Franz Brandenburg, Andreas Gleißner, and Andreas Hofmeier have a 2013 paper that considers the following problem: given a finite partial order $$P$$ and a permutation $$\pi$$ of the same set, find the nearest neighbor to $$\pi$$ among the linear extensions of $$P$$. Here "nearest" means minimizing the Kendall tau distance (number of inversions) between $$\pi$$ and the chosen linear extension. Or, to put it another way: you are given a directed acyclic graph whose vertices are tagged with distinct numbers, and you want to choose a topological ordering of the graph that minimizes the number of pairs that are out of numerical order. Among other results they showed that this is NP-hard, 2-approximable, and fixed-parameter tractable.

An idea I've been pushing (most explicitly in my recent Order paper) is that, when you have a question involving linear extensions of a partial order, you should try to generalize it to the basic words of an antimatroid. So now, let $$A$$ be an antimatroid and $$\pi$$ be a permutation on its elements. What is the nearest neighbor of $$\pi$$ among the basic words of $$A$$? Can the fixed-parameter algorithm for partial orders be generalized to this problem?

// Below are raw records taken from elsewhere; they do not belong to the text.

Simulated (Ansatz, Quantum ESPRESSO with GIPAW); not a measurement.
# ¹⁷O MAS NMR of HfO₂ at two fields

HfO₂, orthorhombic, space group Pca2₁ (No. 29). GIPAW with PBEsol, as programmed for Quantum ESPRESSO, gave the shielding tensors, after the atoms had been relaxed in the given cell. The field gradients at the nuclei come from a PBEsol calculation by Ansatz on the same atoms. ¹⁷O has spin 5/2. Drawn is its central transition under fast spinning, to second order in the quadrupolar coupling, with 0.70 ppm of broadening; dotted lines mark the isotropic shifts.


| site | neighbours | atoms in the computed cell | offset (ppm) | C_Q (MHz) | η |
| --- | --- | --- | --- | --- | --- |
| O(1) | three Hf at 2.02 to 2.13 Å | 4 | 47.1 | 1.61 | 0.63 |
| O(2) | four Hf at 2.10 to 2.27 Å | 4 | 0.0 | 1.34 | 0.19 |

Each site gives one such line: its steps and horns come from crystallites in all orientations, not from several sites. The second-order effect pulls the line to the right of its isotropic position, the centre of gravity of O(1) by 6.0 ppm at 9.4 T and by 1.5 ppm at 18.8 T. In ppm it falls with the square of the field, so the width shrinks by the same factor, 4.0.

Answer: Yes, no, and I don't know. Yes, the problem is still fixed-parameter tractable with a nice dependence on the parameter. No, not all FPT algorithms generalize directly. And I don't know, because I don't seem to have subscription access to the journal version of the BGH paper, the preprint version doesn't include the FPT algorithm, and I don't remember clearly enough what Franz told me about this a month or so ago, so I can't tell which one they're using.

But anyway, here's an easy FPT algorithm for the partial order version of the problem (that might or might not be the BGH algorithm). For any element $$x$$, we can define a set $$L$$ of the elements coming before $$x$$ in the given permutation $$\pi$$, and another set $$R$$ of the elements coming after $$x$$ in the permutation; $$L$$, $$x$$, and $$R$$ form a three-way partition of the elements. We say that $$x$$ is "safe" if there exists a linear extension of $$P$$ that gives the same partition for $$x$$. Otherwise, we call $$x$$ "unsafe". Then in the linear extension nearest to $$\pi$$, every safe element has the same position that it has in $$\pi$$. For, if we had a linear extension $$\sigma$$ for which this wasn't true, then the sequence $$(\sigma\cap L),x,(\sigma\cap R)$$ would also be a linear extension and would have fewer inversions. On the other hand, every unsafe element participates in at least one inversion, so if the optimal solution value is $$k$$ then there can be at most $$2k$$ unsafe elements. Therefore, we can restrict both $$\pi$$ and $$P$$ to the subset of unsafe elements, solve the problem on the resulting linear-sized kernel, and then put back the safe elements in their places, giving an FPT algorithm.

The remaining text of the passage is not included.